10/18/2005

Entry Seven: Sitting in the Stand

[A story in many parts]

I am the disappointing child. Not so much in a general sense because I believe both my parents are proud of me as a son, dad and husband. But in the more specific world of shotgun shells and lures, I am a disappointment; I am not a hunter. I am a first-born child of a first-born child and that mantle carries with it a lot of responsibility, especially when it comes to traditions and “things we do.” My father did his best to make me a hunter in the long, glorious genealogy of Colle men, but without success. No, it was uglier than that. The genealogical experiment was a spectacular, weepy failure. I imagine that The Colle Hunting Man tradition goes back to our families early days in the boggy backwaters of Louisiana when we were known as The Kuhl Hunting Men, fresh off the boat from Germany. I can imagine great, great, great, great relative Wilhelm Kuhl spotting his first nutria on the muddy shore of a bayou and, balancing himself in his peyroux, he loaded up his musket and took aim at his first American kill. Over time, the game got bigger and the guns got better, but everything sights-in on one thing--Colle men were hunters. As a child, I looked that tradition squarely in the face and walked away. But not without a fight. I can recall the many mornings that my dad rustled me out of bed to drive several hours to sit in a freezing, wet, duck blind that was placed on the edge of some levee-rimmed rice field in Central Texas. We had to arrive and be in place before sun-up because that was when we, by law, could start shooting. I remember sitting in the blind, frozen and afraid to move for fear of scaring away the ducks, and wishing that it was light enough to read a book. That was not the example of the hard-edged mentality that a hunter must possess.

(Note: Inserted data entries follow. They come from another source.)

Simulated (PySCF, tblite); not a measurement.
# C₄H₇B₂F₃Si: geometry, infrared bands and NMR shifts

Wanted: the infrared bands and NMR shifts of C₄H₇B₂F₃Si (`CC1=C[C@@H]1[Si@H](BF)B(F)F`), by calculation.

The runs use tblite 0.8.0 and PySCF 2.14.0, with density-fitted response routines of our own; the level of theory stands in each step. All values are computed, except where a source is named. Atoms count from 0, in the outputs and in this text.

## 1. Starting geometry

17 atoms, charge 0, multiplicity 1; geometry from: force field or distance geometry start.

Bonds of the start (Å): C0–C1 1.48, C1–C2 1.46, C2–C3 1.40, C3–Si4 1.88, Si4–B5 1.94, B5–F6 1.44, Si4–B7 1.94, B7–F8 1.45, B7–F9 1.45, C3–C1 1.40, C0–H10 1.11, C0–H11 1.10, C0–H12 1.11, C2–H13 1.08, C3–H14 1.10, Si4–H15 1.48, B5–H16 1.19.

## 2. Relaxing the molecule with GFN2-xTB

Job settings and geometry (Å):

Dad was careful not to let on, but I am sure that he was disappointed his oldest son did not embrace the hunting life. There were early signs that I was not destined for the woods and rice fields–for instance the first time dad let me shoot his shotgun. It was supposed to be a defining moment, a passing of the torch. All I remember was the gun was so heavy that I couldn’t hold it on my shoulder so it kept sliding down my arm and, when I finally pulled the trigger, it "kicked" me so hard that I dropped the gun on the ground and cried. The crowning moment was the morning my dad looked over to my corner of the duck blind and saw me cradling a freshly killed greenhead mallard duck in my arms--and crying. Since most of my memories of hunting involved crying, my dad began to figure out that my time as a hunter was over before it ever really started. Many years later, I was given another chance to embrace the hunting life. I had accepted an invitation from my dad to accompany him on his annual deer-hunting trip with his buddies. I was 39 years old and 27 years had elapsed since my last attempt. I was giving it one more shot. (to be continued...)

All words and images ©2005/J. Colle

3 comments:

the little one said...

What a squirrl....

Jaysephus said...

Dear Little One: I was always the pretty one. You were always the smart one. I'd rather be smart than pretty...

the little one said...

yes..but looks can be deceiving...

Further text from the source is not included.